[MUD-Dev] Internationalisation: The effect of Tongues in virtualsocietes

Michael Chui blizzard36_2002 at yahoo.com
Mon Jul 7 21:49:28 CEST 2003


--- David Kennerly <kennerly at sfsu.edu> wrote:
> Michael Chui wrote:

>> Now, there's another idea floating around. Chris Crawford, in his
>> essay History of Thinking 4, predicts that /programming
>> languages/ will be the next universal language. That the only
>> thing missing is an alphabet.

> Even if you could speak perfect C++ who would care to parse it?

> Programming languages themselves are built on very specific
> semantics and cultural constructs.  They are languages, but their
> native speakers are artificial, by definition.  It is with ardor
> that humans learn to read and type it at a snail's pace; whereas,
> even an ancient desktop can fluently discourse a thousand times
> faster.  But they're just different.  How do you say, in any
> programming language, "I love you"?

This was a prediction, and clearly, there's probably no real path to
it right now. I've been thinking, lately, about how language would
be like if it had been developed via pattern recognition rather than
sequential thinking. I hypothesized that the result would have been
ideas communicated, perhaps, by picture, with details added by
detailing this visual image.

Perhaps, in time, a programming language will arise of this shape? I
don't know. And I'm not at the stage where this is anything of an
issue for me, so it's not as if I'm spending my off-hours pondering
this matter of great import.

>> Global unity is a nice ideal.

> It is?  Why would the world want to become that boring?  Separate
> languages are founded on separate cultures that have separate
> ideologies.  The only times history has known unity (now is
> definitely on the upside of that curve) it has been called an
> empire, and in empires the emperor's language spread.

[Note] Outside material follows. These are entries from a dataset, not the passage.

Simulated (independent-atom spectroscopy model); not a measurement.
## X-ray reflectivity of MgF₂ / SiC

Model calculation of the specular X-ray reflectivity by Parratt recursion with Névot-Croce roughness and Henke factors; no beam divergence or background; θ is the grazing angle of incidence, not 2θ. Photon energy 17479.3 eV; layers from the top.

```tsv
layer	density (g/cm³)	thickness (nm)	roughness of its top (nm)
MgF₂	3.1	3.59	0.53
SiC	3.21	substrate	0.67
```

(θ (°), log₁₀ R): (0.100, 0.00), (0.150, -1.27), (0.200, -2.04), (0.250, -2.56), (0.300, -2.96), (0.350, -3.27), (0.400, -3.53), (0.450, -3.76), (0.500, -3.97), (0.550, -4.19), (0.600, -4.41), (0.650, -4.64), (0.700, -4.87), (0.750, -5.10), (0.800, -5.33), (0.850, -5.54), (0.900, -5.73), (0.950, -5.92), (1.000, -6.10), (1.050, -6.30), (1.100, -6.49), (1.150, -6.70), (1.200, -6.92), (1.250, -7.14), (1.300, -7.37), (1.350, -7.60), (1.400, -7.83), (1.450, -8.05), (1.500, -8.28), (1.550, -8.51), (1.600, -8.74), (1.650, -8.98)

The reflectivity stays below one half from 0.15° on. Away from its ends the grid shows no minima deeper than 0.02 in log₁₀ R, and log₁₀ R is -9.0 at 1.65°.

Said it's a nice ideal, not that it's any aspiration I'd look to.
This is a tangent from the purpose of the mailing list, though, so I
won't get into it, though I'd welcome a foray into philosophy with
you.

--- "Shu-yu Guo (Laptop)" <shu at rufuran.org> wrote:

> Just by speaking English wouldn't create too much of a unison...

Language is a strong point of identity. Most people identify with
their native tongue most strongly, and if not that, then the language
they use most often. Uniting the world underneath a common language
would certainly facilitate global unity, but, of course, there are
plenty of other things to be worked out.